Blood on the Streets, Just Not Here Thursday began with the staccato beat of bad news from Spain, where a series of explosions ripped through a line of railcars during the rush hour in Madrid, destroying nearly two hundred lives while wounding fourteen hundred others.
Blame was, early on, put on Basque Separatists though news reporters were careful to state that if indeed this was the act of the separatists, it marked a serious departure from their general tactics.
When I saw the events on television while sipping my morning coffee and while doing my morning e-mails I thought: this is Madrid's 9/11. Unfortunately, it seemed all too prescient a thought as later in the day it was revealed that responsibility for the tragic events was claimed by Al Qaida and not the Basques.

My heart ached for Madrid, a city I have visited several times and whose streets I have strolled and whose museums I have admired. It is a city that has been reborn in the years since Franco, transforming itself from a faded beauty to a cosmopolitan lady.

This, I am afraid, may be the price they are paying for having sided with us on Iraq. What better way to make a statement? Spain is not as tightly guarded as Britain, a country that has more experience with terrorist activities than any other in the world perhaps.
As Spain suffered, our news gave it weight but not precedence. We sailed straight into the ongoing Martha drama, the controversy over gay marriage, the demand from the Bush Campaign that Kerry offer an apology for calling some Republicans ?crooks?, a train wreck in Queens where one went runaway.
As the day went on I found myself wondering what it was that was bothering me regarding the Madrid story. By evening I had the answer: I was not getting enough information from the U.S. news channels to satisfy me.

And with the realization that this may well have been an attack by Al Qaida I felt I wanted to know even more. I felt a unity with Madrid based in the fact I was in New York, when 9/11 came. Nothing I saw on U.S. television took me inside the event. And having been inside that event, I wanted, needed to feel inside this event.

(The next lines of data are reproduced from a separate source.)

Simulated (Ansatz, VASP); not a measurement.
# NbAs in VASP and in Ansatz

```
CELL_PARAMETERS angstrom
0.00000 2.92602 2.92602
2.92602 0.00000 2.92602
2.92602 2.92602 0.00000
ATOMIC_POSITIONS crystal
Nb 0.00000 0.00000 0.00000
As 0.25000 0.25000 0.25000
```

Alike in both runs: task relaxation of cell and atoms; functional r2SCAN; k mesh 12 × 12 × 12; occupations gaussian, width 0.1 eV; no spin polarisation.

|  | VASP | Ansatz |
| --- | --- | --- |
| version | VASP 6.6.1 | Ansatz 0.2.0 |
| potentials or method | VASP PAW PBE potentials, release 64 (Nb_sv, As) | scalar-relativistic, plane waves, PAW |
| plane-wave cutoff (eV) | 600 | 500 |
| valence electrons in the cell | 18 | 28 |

God love the BBC as their coverage took me there and helped me be in Madrid. Whether it was ETA or Al Qaida it was an act of terrorism and the results of terrorism is something I have seen in the face. The weeping faces in Madrid were like the weeping faces I saw coming up West Broadway from the World Trade Center. The lines of people giving blood were like the lines of people giving blood in New York.

It is the reality of our world; it is part of the new ?normal? that has become part of our lives, a reality that terror must now be thought of on a daily basis as a genuine threat and a real possibility.
Certainly I thought of it as I rode the subway up from downtown to my office and will think of as I ride it again tomorrow and every day until there is a time when terror is not part of our lives ? and that, I am afraid, will not come in my lifetime.

There is a part of me that wants to go to Madrid and stand with them at one of their vigils, hold a candle with them and say prayers with them. As Al Qaida claimed responsibility for Madrid, it also announced it was 90% finished with planning another attack on the United States. Wall Street plunged on the news of possible Al Qaida involvement and whether it was ETA or Al Qaida, hundreds are hurt and too many are dead. One of the Spanish individuals interviewed by the BBC said, "All of Spain was riding on that train."
Not just all of Spain was riding on that train but all of us also.